Cannibalism was rife and some women offered sexual favours in return for food.

There are horrific eye-witness accounts of mothers eating their own children.

In the Ukrainian city of Poltava, Andriy Melezhyk recalled that neighbours found a pot containing a boiled liver, heart and lungs in the home of one mother who had died.

Under a barrel in the cellar they discovered a small hole in which a child’s head, feet and hands were buried. It was the remains of the woman’s little daughter, Vaska.

The Soviet Miracle indeed!

Stalin was not alone in his crazed determination to push through his plan.

The archives reveal one young communist admitting: ‘I saw people dying from hunger, but I firmly believed the ends justified the means.’

Though Stalin was admittedly in a frenzy of nervous tension, it was at this point in 1932 when under another leader the Soviet Union might have simply fallen apart and history would have been different.

Embattled on all sides, criticised by his own comrades, faced with chaos and civil war and mass starvation in the countryside, he pushed on ruthlessly - even when, in 1932, his wife Nadya committed suicide, in part as a protest against the famine.

‘It seems in some regions of Ukraine, Soviet power has ceased to exist,’ he wrote.

‘Check the problem and take measures.’ That meant the destruction of any resistance.

Stalin created a draconian law that any hungry peasant who stole even a husk of grain was to be shot - the notorious Misappropriation of Socialist Property law.

Ends justifies the means, right?

Stalin called the peasants ‘saboteurs’ and declared it ‘a fight to the death! These people deliberately tried to sabotage the Soviet stage’.

Between four and five million died in Ukraine, a million died in Kazakhstan and another million in the north Caucasus and the Volga.

By 1933, 5.7 million households - somewhere between ten million and 15 million people - had vanished. They had been deported, shot or died of starvation.

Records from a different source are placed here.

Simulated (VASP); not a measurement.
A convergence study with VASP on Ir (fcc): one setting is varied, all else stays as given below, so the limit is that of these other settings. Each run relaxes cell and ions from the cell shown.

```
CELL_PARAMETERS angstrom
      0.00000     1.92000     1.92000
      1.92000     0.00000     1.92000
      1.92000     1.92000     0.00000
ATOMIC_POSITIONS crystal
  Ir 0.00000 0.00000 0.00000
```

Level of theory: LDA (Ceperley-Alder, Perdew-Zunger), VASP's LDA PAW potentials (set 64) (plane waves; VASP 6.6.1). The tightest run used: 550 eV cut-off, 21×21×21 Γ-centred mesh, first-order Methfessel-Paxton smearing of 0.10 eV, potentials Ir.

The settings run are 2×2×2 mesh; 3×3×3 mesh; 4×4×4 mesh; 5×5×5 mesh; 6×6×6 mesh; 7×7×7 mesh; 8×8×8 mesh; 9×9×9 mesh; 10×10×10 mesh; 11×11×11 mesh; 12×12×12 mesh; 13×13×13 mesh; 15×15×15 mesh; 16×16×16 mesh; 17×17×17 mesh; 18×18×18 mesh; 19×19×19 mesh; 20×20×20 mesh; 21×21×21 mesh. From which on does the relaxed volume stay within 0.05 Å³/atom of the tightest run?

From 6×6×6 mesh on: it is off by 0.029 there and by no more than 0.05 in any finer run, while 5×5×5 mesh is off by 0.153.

nope, no slaughter here . . . keep moving - look at our shiny new factories and great grain harvest totals . . . and over here is our great new rail system - oh, just ignore that train full of Ukrainian corpses . . .

[quote]Ryan P. McCarter wrote:

[quote]Dabba wrote:Ok, sure. I don’t agree with the Inclosure Acts, which btw only happened in England. However, you still didn’t answer whether you think market forces by themselves were somehow created by government. You just said that the government abused its power… I agree with you.
[/quote]

I see. I think I sort of misunderstood your question.

My personal view of market forces, is that they are the result of “human nature” (I’m going to be extremely loose in my use of this term here; don’t read too far into it) operating inside a particular pre-established framework. In this case, capitalism is the framework, and human nature inside this framework produces the market forces, however the market forces themselves are not human nature. In a different framework, you would have different economic forces. I hope that makes sense.
[/quote]

No. It’s human action. It’s not physics. There are no “forces” involved. If you wanted to make an analogy to physics the markets would be like a field of influence. Human actions influence the market and at the same time are also influenced by it. So if the market is like a physical field then prices would be like electromagnetic charge. If there are no prices there can be no market – just as in physics with out charge there would be no EM field. Got it?

Calling the market a “result of human nature” further obfuscates your conclusion. What is it about human nature that brings about the market?

[quote]Ryan P. McCarter wrote:

[quote]Dabba wrote:

[quote]IrishSteel wrote:
Like I said - great on theory, horrible on practice . . . [/quote]

Just being picky here, but I never understood why people say this. If something is bad in practice, it is bad in theory. A good theory takes into account its own practical application and the real life consequences of its implementation. Not a big deal, but I thought it was worth a mention.[/quote]

Not necessarily. The theory can be “good,” in the sense that its conclusions logically follow from its assumptions, but bad in practice, as it makes bad assumptions. I see what you mean, but I thought I’d clarify.
[/quote]

Right, but then it’s a bad theory! Of course I’m assuming that the theory has been tested. If “A” sounds good on paper and is tested and doesn’t live up to its expectations, it is a bad theory. If 5 years after that someone says, “Oh look at how great A sounds, let’s try it.”, then they cannot possibly call it a good theory because of its practical consequences. Hopefully that makes a bit of sense.

Yes, better than you. The history of the Soviet Union is an extremely politicized topic, as you have demonstrated. Much of it is flat-out false, such as the article you posted. The famine in Ukraine was not deliberate. Once again, you’re blinded by your prejudices.

If the Ukrainian famine was a genocide, a deliberate attempt by Stalin to punish Ukraine, then why did the Politburo release stockpiled grain to the area in 1932? Why did the famine extend to other places, such as Kazakhstan? Moreover, is a large famine at all inconceivable in that area of the world (I’ll give you a hint: they happened at semi-regular intervals under the czar and under the Soviet government)? I’m not denying that government policy made it worse than it otherwise might have been, but you simply must drop this evil empire paradigm you have and look at facts rationally.

It does no one any good when the wealth is so concentrated–a point which I made that you curiously ignored.

“Since the Soviet Union broke apart in 1991, the transition has been difficult for many Russians. It has been an enormous adjustment that they were not prepared for. Many poor people frequently express the view that they were better off under communism.

“Writing in Kommersant newspaper the economist Dmitry Butrin said that Putin’s relative success in fighting poverty over the last decade had been reversed. ‘The official poverty rate has gone up by precisely 6 million people. All of the gains in fighting poverty during the period 2000-2008 have been utterly wiped out,’ Butrin said.”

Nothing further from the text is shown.